CS Lewis’s Lost Aeneid; Arms and the Exile

edited by A.T. Reyes

Continuing my theme this year of Translation, I would like to share my toughts on a wonderful ‘new’ translation of parts of the Aeneid.

Lewis scholars have known for some time that he had been working on a translation of Virgil’s Aeneid, a poem which he loved, lived with, and learned from throughout his life. But only in the last few years has it been recovered and edited, and now it has been published and made available for everyone, and it has certainly been worth the wait! I had expected only fragments, perhaps no more than  a dozen lines here and another half dozen there, but what we get is the whole of book 1, most of book 2, substantial parts of the vital book 6 and then tantalising fragments from the other books. AT Reyes has done a splendid job of editing it all, giving a full facing page Latin text, writing fine summaries to fill in the gaps, and providing an excellent introduction which draws together Lewis’s many appreciations of Virgil in his critical prose and also his various discussions of the art of translation. The introduction alone will be a real resource both for Lewis scholars and for those for whom translation, its losses and gains is an endless fascination. But the heart of he book is in Lewis’s own long, loping, rangey verse translation, full of felicities and an unashamedly, beautiful, romantic and adventurous ‘take’ on its original.  Lewis has chosen rhyming couplets in English Alexandrines and deployed them to great efect. the Alexandrine is essentialy a line of iambic pentameter with an extra ‘foot’, an extra two syllables with a single stress, tacked on. This is what gives the verse its sense of bounding length, of stride, for an ear attuned to the more usual five stress line.

We know from various letters that Lewis read substantial parts of this translation at meetings of the Inklings, and it is clearly designed to be read aloud, and reads suerbly. To give you a flavour of what I mean I have read three passages for you onto audio boo, the links are below and I have chosen them to suggest the sheer range of effects Lewis is able to achieve with this verse form. They are all from book 1 and I hope they will whet your appetite to go out and read the whole thing for yourself.

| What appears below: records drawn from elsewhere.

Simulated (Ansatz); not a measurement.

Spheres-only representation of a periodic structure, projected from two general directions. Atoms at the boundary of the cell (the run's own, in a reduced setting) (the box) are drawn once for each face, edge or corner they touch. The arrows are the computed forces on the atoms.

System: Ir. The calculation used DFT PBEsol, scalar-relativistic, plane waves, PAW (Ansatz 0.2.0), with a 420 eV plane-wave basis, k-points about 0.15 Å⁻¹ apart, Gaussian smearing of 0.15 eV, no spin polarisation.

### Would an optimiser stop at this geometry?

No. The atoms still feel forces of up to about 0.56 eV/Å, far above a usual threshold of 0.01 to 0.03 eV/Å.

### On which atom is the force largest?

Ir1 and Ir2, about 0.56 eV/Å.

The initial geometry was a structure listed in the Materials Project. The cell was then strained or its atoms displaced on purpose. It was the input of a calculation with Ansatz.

As always you can hear the reading either by clicking on the play button if it appears in your browser, or if no play button appears you can click on the title of the extract and be taken to my audioboo page and play it there

The first passage is a description of the storm Juno sends to wreck the trojan fleet, lines 102-123. Reyes points out in his introduction that there are some striking paralells between this description, as Lewis translates it here, and his own description of the great storm in the Voyage of the Dawn Treader. Its stirring stuff. See what you think.

Juno’s Storm

The second passage is the one where Dido first sees Aeneas I give more of the context in the audioboo. This is line 585-609

Dido Meets Aeneas

The third passage tells how Venus sends her son Cupid in disguise to the feast dido has given Aeneas and causes her to fall in lve with him. this passage particularly shows Lewis power to summon sensuous and romantic language and imagery even in the sound of his words. as before I have given a little context and commentary as part of the audioboo recording. these are lines 683-720

Dido Falls in Love

For Lewis Virgil was a poet who could both celebrate the beauty and majesty of life in this world and at the same time keep the soul attuned to longing, kindle its desire, for the ‘ever-receding  shore’, for the land we long for. Virgil’s epic of the founding of the City of Rome becomes in his imagination, as it did in the imagination of Dante before him, the epic of our wondering, always longing journey towards the City of God.